Re: UTF-8 and Kermit

From: Markus G. Kuhn (kuhn@cs.purdue.edu)
Date: Tue Jul 15 1997 - 16:57:58 EDT


Frank da Cruz wrote on 1997-07-15 20:15 UTC:
> > Can Kermit already be switched to handle UTF-8?
>
> Nope, not yet.

Since you use already Unicode internally, this should be *very* easy to
implement. Based on my experience as the person who added UTF-8 support
to the Linux console driver two years ago, I would say adding UTF-8
will require less than one hour of work.

Feel free to use any of the UTF-8 code from linux/drivers/char/console.c
in the Linux kernel distribution.

> > If a terminal emulator handles UTF-8, then the C1 characters will be
> > interpreted AFTER the UTF-8 decoding has taken place.
> >
> I guess. The whole issue of Unicode as an on-the-wire character set, and
> its many possible encodings, especially in terminal emulation, is going to
> be an interesting one for some time to come. I don't know what else to say.

From the rest of your mail I see that you have many missunderstandings
about UTF-8. I hope I can claify a few things:

You just declare UTF-8 as the character set encoding on the line, and
this activates a piece of code in kermit that first of all sends every
incoming byte through a UTF-8 -> UCS-2 routine, and then you continue
with all the normal processing after this conversion. All communication
coming from the Unix machine will be UTF-8, without any switching.
The purpose of UTF-8 is to make ISO 2022 switching unnecessary.

> The day we have to deal with it is the day that you Telnet to (say) a UNIX
> host and the herald and "login:" prompt come out in Unicode.

Every Plan9 machine is already doing this and has been doing this for many
years. See <ftp://ftp.informatik.uni-erlangen.de/pub/doc/ISO/charsets/
UTF-8-Plan9-paper.ps.gz> for UTF-8 as used in Plan9.

> Which is not the
> same thing as logging in (as we do now) in ASCII or Latin-1, etc, and then
> maybe trying to display a Unicode file.

No, it is exactly the same! Since UTF-8 is upwards compatible to
7-bit ASCII, you will not even notice that you are on a UTF-8 system
until you get the first non-ASCII character displayed. Just as with
ISO 8859-1. The login: will be sent as exactly the same byte sequence.

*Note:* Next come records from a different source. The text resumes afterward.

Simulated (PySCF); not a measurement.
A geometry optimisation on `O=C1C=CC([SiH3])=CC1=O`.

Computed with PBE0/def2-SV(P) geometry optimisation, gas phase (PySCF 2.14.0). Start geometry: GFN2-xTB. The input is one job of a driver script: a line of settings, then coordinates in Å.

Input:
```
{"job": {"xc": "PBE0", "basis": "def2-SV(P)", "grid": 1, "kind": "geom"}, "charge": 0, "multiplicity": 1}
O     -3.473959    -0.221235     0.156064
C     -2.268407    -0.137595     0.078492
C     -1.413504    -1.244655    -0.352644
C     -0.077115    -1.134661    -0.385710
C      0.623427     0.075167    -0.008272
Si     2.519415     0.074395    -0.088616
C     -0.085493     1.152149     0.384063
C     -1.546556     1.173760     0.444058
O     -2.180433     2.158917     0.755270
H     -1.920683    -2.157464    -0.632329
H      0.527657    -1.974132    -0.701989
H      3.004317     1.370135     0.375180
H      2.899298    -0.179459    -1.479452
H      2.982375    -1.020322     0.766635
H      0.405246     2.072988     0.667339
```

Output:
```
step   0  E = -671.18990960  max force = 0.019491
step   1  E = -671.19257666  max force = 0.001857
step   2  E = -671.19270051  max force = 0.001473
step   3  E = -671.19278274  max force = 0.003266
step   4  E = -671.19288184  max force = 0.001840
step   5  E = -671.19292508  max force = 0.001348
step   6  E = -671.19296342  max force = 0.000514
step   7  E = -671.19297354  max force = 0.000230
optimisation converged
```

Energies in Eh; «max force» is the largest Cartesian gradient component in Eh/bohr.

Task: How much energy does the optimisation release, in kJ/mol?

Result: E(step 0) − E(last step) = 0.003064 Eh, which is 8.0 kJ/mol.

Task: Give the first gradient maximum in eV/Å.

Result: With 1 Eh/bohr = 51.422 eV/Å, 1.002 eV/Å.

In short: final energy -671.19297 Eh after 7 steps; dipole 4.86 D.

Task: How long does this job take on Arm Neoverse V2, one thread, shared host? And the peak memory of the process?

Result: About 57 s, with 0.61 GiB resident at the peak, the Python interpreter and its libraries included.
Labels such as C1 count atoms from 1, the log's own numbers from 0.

> And I'm not sure how we'd handle that
> anyway. If it was anything else, we could have a host-resident file viewer
> that sent the proper ISO 2022 sequences before and after the file, but as far
> as I know, there is nothing like that for Unicode / UTF-8 / etc, since these
> do not have the ISO character-set structure.

No!

In a Unicode Unix system (just like in Plan9), absolutely everything
is encoded in UTF-8: text files, file names, environment variable names
and contents, program messages, etc. Unix is much too ASCII oriented to
allow anything but UTF-8 to be used as an Unicode encoding.
Every ASCII file is already a UTF-8 file, so there is not too much
to change (unless you have ISO 8859-1 files which have to be sent
through GNU recode once).

You won't see UCS-2 files on Unix systems. UCS-2 will only be used as
wchar_t inside programs like editors that benefit from an internal
1-word-per-character representation. The ISO C library with its
multi-byte functions (unfortunately not described in K&R 2nd edition,
therefore not known by many C programmers) provides the function to
convert between UTF-8 (called the "multi-byte encoding in ISO C")
and wchar_t.

> Stated another way: is there a movement afoot to register Unicode, UTF-8,
> etc, with ISO so that they get ISO 2022 escape sequences?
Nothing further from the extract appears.